A criminal complaint filed in U.S. District Court in Alexandria,
Va., charges that Benjamin James Johnson, 27, tried to bring the
paintings into this country last Thursday. They were contained in a
large cardboard box that was examined by Customs agents at Dulles
International Airport outside Washington.
An affidavit filed with the criminal complaint says that Johnson,
who accompanied U.S. troops in Baghdad, gathered up the paintings at a
palace that belonged to Uday Hussein, one of Iraqi President Saddam
Hussein's sons. The paintings depict Saddam and Uday.
Johnson, who initially told Customs officials he was given the
paintings by Iraqi citizens, said he had planned to keep them
"for decoration" and to provide one to his employer, the
affidavit says. It is U.S. policy that all such items belong to the
Iraqi people.
Johnson worked for six years as a satellite truck engineer for Fox
News Channel, which fired him after learning he had admitted to taking
the paintings, a network statement said.
"This is an unfortunate incident and his supervisor took the
appropriate action for this transgression," the statement added.

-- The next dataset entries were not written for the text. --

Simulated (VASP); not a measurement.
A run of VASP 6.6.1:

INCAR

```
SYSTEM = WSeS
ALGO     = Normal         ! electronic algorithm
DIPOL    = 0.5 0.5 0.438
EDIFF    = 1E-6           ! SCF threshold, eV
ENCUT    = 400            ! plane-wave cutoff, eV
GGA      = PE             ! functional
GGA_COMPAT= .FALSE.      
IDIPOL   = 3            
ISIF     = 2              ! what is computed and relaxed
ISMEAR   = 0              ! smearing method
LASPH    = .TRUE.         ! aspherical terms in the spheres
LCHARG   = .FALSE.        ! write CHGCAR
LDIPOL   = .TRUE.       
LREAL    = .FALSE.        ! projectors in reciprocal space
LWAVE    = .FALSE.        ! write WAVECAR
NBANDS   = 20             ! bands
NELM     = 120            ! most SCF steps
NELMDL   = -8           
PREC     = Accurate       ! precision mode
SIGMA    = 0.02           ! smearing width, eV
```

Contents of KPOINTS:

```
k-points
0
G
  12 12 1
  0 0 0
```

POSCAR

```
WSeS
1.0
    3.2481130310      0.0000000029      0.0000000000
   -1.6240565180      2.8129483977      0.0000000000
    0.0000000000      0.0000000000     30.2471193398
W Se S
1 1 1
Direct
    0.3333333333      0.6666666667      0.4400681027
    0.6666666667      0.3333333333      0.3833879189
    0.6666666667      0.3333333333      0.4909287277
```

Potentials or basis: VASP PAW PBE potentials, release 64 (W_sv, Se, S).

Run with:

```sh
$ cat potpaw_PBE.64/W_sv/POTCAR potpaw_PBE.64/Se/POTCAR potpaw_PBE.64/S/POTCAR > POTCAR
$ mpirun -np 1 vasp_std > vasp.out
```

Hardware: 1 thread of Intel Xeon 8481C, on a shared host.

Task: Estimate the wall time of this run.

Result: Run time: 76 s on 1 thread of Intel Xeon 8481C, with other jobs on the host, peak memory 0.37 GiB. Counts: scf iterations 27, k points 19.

The case was one of several to be detailed later Wednesday by
Customs officials, who have seized other Iraqi artworks, weapons and
other materials people have tried to smuggle into this country.
Museums, businesses, government offices and homes were widely
looted in Baghdad after the fall of Saddam's regime. Among the items
stolen were thousands of artworks and other antiquities, some
thousands of years old, from Iraq's vast collections of items from
Assyrian, Mesopotamian, Sumerian and other cultures.
An examination of Johnson's luggage also turned up 40 Iraqi
Monetary Bonds and a visitor's badge from the U.S. embassy in Kuwait.
Johnson, who lives in Alexandria, Va., has not been arrested but is to
appear before a federal magistrate next Tuesday.